San Diego With all the trouble in the Balkans these days, you'd think that the Predator, that unmanned aerial vehicle, or UAV, produced by La Jolla's General Atomics, owned by billionaire brothers Neal and Linden Blue, would be flying off the shelves. Not so, says the magazine Aviation Week and Space Technology, which reports that the program is "a victim of internecine conflict within the U.S. Air Force," slowing the vehicle's development "as a weapon carrier and as a testbed for future unmanned air combat vehicle designs." With deployments in Bosnia (1995), Kosovo (1999), and Iraq (this year), the robotic flyer is proclaimed "a combat success" by the magazine, which also claims that "Predator has crossed a hurdle that some liken to breaking the sound barrier. Precision weapons have been fired from the aircraft, and additional types of weaponry are being proposed for testing. Last month, after a fast-paced test program supported by the Army, the Predator made three hits on stationary tanks with three shots by Hellfire anti-armor weapons. Moreover, senior Air Force leaders want to move into the area of air-to-air combat by firing short-range, heat-seeking AIM-9 Sidewinder missiles from the UAV. These two efforts could peel away many of the unknowns surrounding the use of lethal weaponry from aircraft with no human pilot on board." But a squabble over who will control Predator's destiny has erupted, claims Aviation Week. Its fate has been turned over to "Big Safari," which the publication describes as a "shadowy organization" inside the Pentagon that has "developed small numbers of classified payloads and specialized aircraft for clandestine reconnaissance missions. It operates under special rules that allow it to avoid much of the cumbersome acquisition procedure in exchange for new, quickly fielded technical capabilities." Some Air Force brass want to take Predator away from Big Safari and "normalize" its development, but others want to keep it wrapped in secrecy. Air Combat Command's General John Jumper told the magazine he's in the former camp. "Those people are very good at getting things on a platform quickly,'' Jumper says of Big Safari. "What they are less good at is normalizing systems. My objective is to normalize the Predator [including] its tech data, its maintenance practices, and the metrics used to judge its performance.''
Change of climate Navy dolphins from Point Loma have arrived in Alaska for cold-weather combat training, reports the Anchorage Daily News. Loma, Splash, Luke, Fathom, and Dinky arrived last Tuesday at Ketchikan International Airport on a C-17 air transport to participate in the Pentagon's so-called "Northern Edge" training exercises. Before leaving San Diego, the paper says, the dolphins spent two hours a day in frigid water to build up their blubber. A Navy spokesman told the paper that the dolphin program used to be secretive but no longer is because "making information about the program public makes it easier to refute claims of abuse from animal-rights groups." The Alaska trip was, however, not publicized in San Diego ... Hugh Gerhardt of Olive Township, Michigan, is gearing up for a September motorcycle journey from San Diego to Corpus Christi, Texas. The trip will be fueled by a single 12-gallon tank of refined soybean oil, or "biodiesel"... John Warren, publisher of the Voice and Viewpoint newspaper in Southeast San Diego, is out with a harsh critique of San Diego Unified School District superintendent Alan Bersin, entitled "The Tragedy of Alan Bersin and the African American Community." Writes Warren, "Some of our churches and pastors have been bought off or through their silence appear to give consent to the actions of a man who listens only to himself...."

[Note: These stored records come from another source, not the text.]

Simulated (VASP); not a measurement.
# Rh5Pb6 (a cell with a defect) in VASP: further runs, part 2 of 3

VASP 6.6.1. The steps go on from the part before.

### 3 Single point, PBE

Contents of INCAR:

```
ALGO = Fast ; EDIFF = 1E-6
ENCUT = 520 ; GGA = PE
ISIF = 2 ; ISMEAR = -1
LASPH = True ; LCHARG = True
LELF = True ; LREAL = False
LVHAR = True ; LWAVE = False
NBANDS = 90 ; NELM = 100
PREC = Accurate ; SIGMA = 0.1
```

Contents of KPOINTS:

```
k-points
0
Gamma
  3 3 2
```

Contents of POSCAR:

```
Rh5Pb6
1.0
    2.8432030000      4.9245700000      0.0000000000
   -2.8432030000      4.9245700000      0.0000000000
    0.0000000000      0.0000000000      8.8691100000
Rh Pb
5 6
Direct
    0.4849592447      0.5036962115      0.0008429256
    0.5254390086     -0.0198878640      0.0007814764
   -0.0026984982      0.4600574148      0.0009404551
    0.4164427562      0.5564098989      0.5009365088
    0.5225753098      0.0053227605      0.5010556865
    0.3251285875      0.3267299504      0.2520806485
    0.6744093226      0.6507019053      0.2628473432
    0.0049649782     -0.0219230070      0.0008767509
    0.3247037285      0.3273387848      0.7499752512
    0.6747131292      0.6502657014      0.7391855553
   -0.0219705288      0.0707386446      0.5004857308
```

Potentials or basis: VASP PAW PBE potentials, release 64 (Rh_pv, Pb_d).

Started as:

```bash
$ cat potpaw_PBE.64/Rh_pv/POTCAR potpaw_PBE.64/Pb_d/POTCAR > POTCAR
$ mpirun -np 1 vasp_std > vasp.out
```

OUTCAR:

Clipped The L.A. Daily News reports that "Clippers owner Donald Sterling is considering selling the team to San Diego Padres owner John Moores, who would move the team south. The pair had dinner recently at Staples Center".... San Diego is the 13th most expensive city in America for business travelers, says Controller's Report, costing an average of $253.29 a day, including $143 for a hotel room, $54 for a rental car, and $56 for meals. The national average is $215.14.